And…. that’s about all we’re getting here in terms of plot, which is fine by me. The remainder of the film basically consists of a long series of nocturnal stalkings, random vampiric encounters, eerie, fog-shrouded mesmerism and stern lectures on vampire lore, all of which tend to blur into one, in the best possible way.

In a sense, this mirrors the kind of “characters wandering around bumping into each other” stuff that blights the middle acts of the Blood Island films, but the superior artistry and atmosphere of ‘The Blood Drinkers’ manages to transform this directionless drift into a far more pleasing sensation of woozy, nightmarish delirium, comparable to that subsequently perfected in Europe by the ‘Erotic Castle Movies’ of the early 1970s.

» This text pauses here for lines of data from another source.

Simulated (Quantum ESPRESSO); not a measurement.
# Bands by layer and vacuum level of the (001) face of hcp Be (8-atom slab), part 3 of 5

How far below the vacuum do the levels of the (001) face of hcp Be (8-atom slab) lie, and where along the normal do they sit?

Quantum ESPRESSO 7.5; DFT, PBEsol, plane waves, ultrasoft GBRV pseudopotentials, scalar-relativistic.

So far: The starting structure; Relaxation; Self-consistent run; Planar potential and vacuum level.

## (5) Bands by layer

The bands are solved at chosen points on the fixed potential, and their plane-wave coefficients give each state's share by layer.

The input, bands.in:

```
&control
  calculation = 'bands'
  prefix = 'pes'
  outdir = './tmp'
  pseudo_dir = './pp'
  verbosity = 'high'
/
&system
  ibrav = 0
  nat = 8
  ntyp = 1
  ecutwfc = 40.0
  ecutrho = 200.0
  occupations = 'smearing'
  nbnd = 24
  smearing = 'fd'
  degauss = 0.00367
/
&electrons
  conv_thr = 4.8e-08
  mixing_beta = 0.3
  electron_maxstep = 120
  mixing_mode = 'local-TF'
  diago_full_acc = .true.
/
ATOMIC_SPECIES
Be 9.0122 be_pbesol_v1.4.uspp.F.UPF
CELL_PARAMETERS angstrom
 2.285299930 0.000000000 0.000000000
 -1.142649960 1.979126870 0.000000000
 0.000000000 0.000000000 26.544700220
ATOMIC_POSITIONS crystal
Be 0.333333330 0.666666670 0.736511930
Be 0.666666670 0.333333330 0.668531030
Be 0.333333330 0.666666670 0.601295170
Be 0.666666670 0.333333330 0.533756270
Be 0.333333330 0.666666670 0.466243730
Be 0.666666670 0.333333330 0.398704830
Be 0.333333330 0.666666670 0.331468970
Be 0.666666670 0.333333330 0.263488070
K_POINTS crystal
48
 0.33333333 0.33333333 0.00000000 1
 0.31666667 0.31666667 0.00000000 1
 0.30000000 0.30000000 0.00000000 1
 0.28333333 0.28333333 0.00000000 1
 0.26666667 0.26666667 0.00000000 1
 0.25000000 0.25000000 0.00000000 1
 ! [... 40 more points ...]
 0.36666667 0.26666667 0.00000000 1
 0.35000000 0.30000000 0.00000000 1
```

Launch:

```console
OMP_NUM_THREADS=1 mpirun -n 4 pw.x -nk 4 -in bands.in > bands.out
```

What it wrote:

In one particularly startling ‘primal scene’, Charita is awakened in night, only to find the ravenous zombified corpses of her recently buried parents stomping toward her in their grave-clothes. They proceed to man-handle her and attempt to chew her neck with their newly acquired fangs, until Dr Marco materialises out of the darkness and begins flagellating his badly behave undead minions with a giant bull-whip! Holy hell.

Elsewhere, Tanya and Katerina (who now seems to be wandering around under her own steam after drinking some blood, so I’m not sure where that leaves the plot…?) emerge from massive banks of fog (seriously, this film goes toe-to-toe with 1960’s ‘City of the Dead’ for sheer quantity of dry ice), diaphanous gowns swirling as they sl-o-o-w-l-y approach their hypnotised victims, Theremin blaring wildly on the soundtrack. It is all absolutely marvellous.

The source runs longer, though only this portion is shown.